Bullied at Work

I get bullied at work. This is my space for ranting about it. It's also somewhere for myself and others who are being bullied to share ideas on how to deal with bullies at work.

Saturday, January 27, 2007

Examining the Remaining Options

Following the recent, very unsatisfactory meeting with puh's manager I remain very concerned. Yesterday evening I felt low, close to tears again, unhappy about having to come to work under the prevailing circumstances.

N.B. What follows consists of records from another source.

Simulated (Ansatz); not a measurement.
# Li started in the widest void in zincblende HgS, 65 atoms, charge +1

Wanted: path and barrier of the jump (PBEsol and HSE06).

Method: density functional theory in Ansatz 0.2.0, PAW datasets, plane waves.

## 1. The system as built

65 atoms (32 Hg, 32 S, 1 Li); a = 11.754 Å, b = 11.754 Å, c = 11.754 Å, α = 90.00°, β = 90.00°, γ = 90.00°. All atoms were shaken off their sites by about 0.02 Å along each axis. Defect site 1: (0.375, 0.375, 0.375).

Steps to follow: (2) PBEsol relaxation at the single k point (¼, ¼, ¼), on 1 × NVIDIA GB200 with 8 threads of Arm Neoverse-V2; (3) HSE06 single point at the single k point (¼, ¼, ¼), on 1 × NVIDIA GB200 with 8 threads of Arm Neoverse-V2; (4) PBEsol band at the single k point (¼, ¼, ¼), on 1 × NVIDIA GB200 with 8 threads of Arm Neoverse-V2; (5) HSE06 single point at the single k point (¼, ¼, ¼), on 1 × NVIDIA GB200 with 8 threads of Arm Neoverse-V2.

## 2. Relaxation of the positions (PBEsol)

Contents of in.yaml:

This morning’s journey into work was completely occupied with anxieties about how things will now proceed. I feel that not enough has been done to help me preserve my mental health whilst at work. I am considering what I might be able to do to address that further.

Friday, January 26, 2007

Poem

Once I had an angel
I held it in my hand
It disappeared again today
I don't know where I stand.

Three Steps Back

I'm so angry and upset right now ! I feel I hate my working life and just want to be away from it with all my heart.

Any shred of hope I had for improving things feels like it has just been completely stamped out. My bully's manager has today basically just left me with the received message that 'She's your manager, she's just managing you, you have to be managed, live with it.'

So f*cking wrong !


I feel endangered. I'm worried I might self harm right now because there's no point to trying to do the right thing or be a good person. I am raging inside and miserable. F*ck, f*ck, F*ck ! So bloody pointless !

Sunday, January 14, 2007

Progress ?

I finally decided last week that 'something had to be done'. What decided me was the night I sat through a group meeting with 'puh' for an hour, then walked to the bus stop and burst into tears because I was so tense. That plus the prospect of being 'appraised' by 'puh' in the near future.

The 'something' that I did was to speak with 'puh's line manager about my take on the situation. I didn't manage to do it without crying, but I did hold it together well enough to keep speaking, to put my points across and to make it clear that it isn't 'just me' 'being oversensitive and taking things too personally'. I feel proud of myself for managing that much, given how bad the hurt is.

The situation is affecting my health and won't improve without some interventions. Also, I won't let it harm my personal out-of-work relationships, which me going home crying suggests will happen soon if I don't get assistance with the matter. So I went through all the rigmarole of explaining that I know we struggle to communicate, have different personalities etc., made it clear I'd rather deal with the matter in an adult-adult fashion through mediation than through 'procedures' etc..

I've now been asked to go away and come up with a list of 'positive' 'suggestions' as to how puh can adapt her approach to me. Her line manager is meanwhile going to talk to puh about stuff and give her some similar task. Then at the end of this week I have another meeting with him to see where we are at.

I'm worried how puh will react, but I feel I have done my best to be fair and reasonable and not to be aggressive in what I said. Fingers crossed that her line manager can help, even though he is still trying to make it mostly about me. He did concede that puh has 'a rather direct approach' (or words to that effect), but used that to reassure me that she hasn't expressed concerns over my work, so he figures she actually doesn't really have a problem with me, where she has spoken up about other members of staff previously.

*Outcome pending*

Monday, January 08, 2007

So hard to stay my 'steel' self

Talked this lunch time to one of the colleagues I mentioned before. She was very encouraging, and eager to keep me strong and have me go ahead with tackling the situation between 'puh' and myself.

I need to make an appointment to see 'puhs' line manager, but I am finding it hard to bite the bullet. I need to be sure that it is really Me who goes ahead with whatever happens, and that it's not being done because other people think it's what I should do. I guess I am not confident enough of that fact yet to commit to action.

At the same time, I do have to admit that while things stay the same I am going to get more and more stressed and anxious about my situation. I guess in the World of Cheese I am 'Haw', the little person who finds it hard to go with change when it is there and necessary, but who does it in the end.

(See the book 'Who Moved My Cheese').